Friday, 29 July 2016

Fire damage

This morning Statistics Canada issued its first report on the overall state of the economy since the Fort McMurray wildfires. It revealed that GDP fell by 0.6 percent in the month of May, a slightly worse outcome than the consensus of analysts' expectations. This is the worst single monthly performance since the depths of the financial crisis, back in 2009.  After a strong start in January, GDP has fallen in three of the last four months.

Unsurprisingly, the decline was led by the non-conventional oil sector, which is centered on Fort Mac. Output there plunged by 22 percent in the month, a number that surprises only in the sense that some of the more apocalyptic reportage at the time suggested that the entire sector was basically shut down. As with the stories that seemed to imply that the whole city had been burned to the ground, this was evidently an exaggeration.  There was also a decline in manufacturing output, but this too reflected the impact of the fire, as oil refining is classified as a manufacturing activity.  

What next?  June likely saw some recovery in oil sands output, but not to pre-wildfire levels, so it seems certain that even if GDP rebounds somewhat for the month, it will not recoup all of May's losses. As  a result, the quarterly GDP data for Q2 now seem certain to see a decline, which will no doubt see the R-word (for recession) popping up in newspaper headlines again. For Q3 and beyond, barring some further one-off shock, it seems likely that growth will resume its gentle upward trend. The reconstruction effort now underway at Fort Mac will provide a small boost to the overall picture: housing agency CMHC recently described the coming building boom there as unprecedented, but as it's a city of 80,000 in a country with a population of 36 million, the impact should not be overstated.

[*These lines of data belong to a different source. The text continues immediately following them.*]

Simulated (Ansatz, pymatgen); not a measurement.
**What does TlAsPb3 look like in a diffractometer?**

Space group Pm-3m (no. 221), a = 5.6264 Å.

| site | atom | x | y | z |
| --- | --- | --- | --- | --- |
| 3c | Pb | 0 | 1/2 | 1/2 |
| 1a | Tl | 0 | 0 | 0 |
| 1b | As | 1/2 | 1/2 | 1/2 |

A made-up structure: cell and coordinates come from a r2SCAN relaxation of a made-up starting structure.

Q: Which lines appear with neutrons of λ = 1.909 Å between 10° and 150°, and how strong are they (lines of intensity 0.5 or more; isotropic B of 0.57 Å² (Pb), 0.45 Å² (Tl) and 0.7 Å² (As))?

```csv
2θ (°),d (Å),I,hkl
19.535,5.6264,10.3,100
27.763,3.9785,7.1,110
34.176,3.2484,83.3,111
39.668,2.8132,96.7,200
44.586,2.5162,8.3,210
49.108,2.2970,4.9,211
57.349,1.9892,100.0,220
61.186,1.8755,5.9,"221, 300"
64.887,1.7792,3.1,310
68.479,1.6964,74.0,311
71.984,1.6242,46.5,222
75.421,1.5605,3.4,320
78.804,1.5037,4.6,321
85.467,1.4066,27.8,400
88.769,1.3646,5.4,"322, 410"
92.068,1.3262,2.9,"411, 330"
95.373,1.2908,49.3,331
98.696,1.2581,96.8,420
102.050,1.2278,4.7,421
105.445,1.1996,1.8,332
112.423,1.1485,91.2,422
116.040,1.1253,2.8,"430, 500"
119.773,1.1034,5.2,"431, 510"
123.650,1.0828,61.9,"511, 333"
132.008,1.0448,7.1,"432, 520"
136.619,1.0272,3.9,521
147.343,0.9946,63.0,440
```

The really significant takeaway from the May GDP data, and from the economy's sluggish performance since February, is not really about oil per se. Rather, what we are continuing to discover, month after month, is that the Bank of Canada's hopes of seeing a rebalancing of the economy away from resource extraction are looking increasingly forlorn. The manufacturing sector, in particular, is proving itself largely incapable of responding to the supposed advantages created by the lower exchange rate -- no surprise to those of us who think that the decline in the sector is inexorable rather than merely cyclical.

All of this leaves the Bank of Canada stuck on the sidelines, even as evidence grows that its low interest rate policy is producing a housing bubble that is starting to spread beyond just Toronto and Vancouver,  An excitable journalist recently wrote a column about why "low interest rates may last for the rest of your life".  It's certainly starting to feel that way, and that's not a good thing.